Projection Design

“Projection Design” offers a hands-on approach to the design, planning and execution of digital projections in a variety of performance spaces by using a combination of industry standard and open source research software tools. This blog will serve as an online text for the developing book, "Technical Ecstasy" and link for the web-readings, online tutorials,software resources historical examples, video art and performance examples and essential class communications for Projection Design class taught by Patrick Pagano

Tuesday, September 2, 2014

Expanded Cinema, Introduction – Buckminster Fuller

Buckminster Fuller, in his introduction to Expanded Cinema compares modern man on the surface of the planet to a baby gestating in its mother's womb.

He argues that a gestating child knows nothing of the larger universe and is only aware of the world within its immediate confines. After a child is born they go through a great process of being acclimated to the planet on which they life. And yet this is yet another womb, which doesn't reflect the reality of the universe, but a more simplified and understandable human womb.

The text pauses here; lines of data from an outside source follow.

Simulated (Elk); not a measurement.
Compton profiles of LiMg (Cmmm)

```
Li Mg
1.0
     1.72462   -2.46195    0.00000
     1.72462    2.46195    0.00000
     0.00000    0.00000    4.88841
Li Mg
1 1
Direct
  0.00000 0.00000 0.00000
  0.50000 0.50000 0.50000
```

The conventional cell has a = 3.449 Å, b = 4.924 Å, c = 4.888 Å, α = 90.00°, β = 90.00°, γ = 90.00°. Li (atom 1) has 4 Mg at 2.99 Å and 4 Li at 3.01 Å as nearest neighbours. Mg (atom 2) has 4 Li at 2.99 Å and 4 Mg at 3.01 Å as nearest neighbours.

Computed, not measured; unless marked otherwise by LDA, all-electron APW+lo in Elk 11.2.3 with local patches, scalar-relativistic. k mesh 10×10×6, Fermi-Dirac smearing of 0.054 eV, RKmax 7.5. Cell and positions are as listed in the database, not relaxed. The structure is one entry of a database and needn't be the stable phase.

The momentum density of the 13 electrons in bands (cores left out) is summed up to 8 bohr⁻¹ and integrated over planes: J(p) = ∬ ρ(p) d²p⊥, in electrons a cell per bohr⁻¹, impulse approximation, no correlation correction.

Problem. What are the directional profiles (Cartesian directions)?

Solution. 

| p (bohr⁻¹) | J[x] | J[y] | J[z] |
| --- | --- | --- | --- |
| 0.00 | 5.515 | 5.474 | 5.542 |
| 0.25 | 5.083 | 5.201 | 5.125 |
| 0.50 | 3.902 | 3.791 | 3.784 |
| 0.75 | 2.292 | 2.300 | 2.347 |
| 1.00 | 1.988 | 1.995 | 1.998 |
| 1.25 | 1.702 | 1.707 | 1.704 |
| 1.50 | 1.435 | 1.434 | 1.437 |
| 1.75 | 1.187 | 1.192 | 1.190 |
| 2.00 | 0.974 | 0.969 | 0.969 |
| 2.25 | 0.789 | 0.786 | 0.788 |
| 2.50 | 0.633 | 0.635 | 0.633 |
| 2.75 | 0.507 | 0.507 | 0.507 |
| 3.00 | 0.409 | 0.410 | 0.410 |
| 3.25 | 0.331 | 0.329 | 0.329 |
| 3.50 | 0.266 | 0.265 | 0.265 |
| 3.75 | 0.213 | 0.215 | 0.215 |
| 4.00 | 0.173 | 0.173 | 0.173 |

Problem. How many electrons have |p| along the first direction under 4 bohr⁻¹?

He demonstrates this by our common language of left, right, up and down. They reflect thinking about place and position based on living upon a flat plane. He further identifies the flaw in nation states claiming land and airspace, and show how it mathematically makes little sense, nor does it make sense in the grand scheme of the universe.

This is an interesting metaphor that, while it seems like an almost sarcastic comparison, it reminds me of an argument by Joseph Campbell, stating that most human spiritual traditions contain some reverence and ceremony related to water (baptism, for example). He draws the origins of this focus on water to its ability to cleanse and sustain life, but also its connection to birth (amniotic fluid).

Buckminster Fuller's argument makes an additional twist on this idea. Earth is considered the blue planet because it has a large amount of life-sustaining water. In some twisted way Buckminster Fuller's metaphor is even stronger in this viewpoint: the earth is one of the only safe places in the universe that can sustain human life, much as the womb is one of the safe places for a nascent human.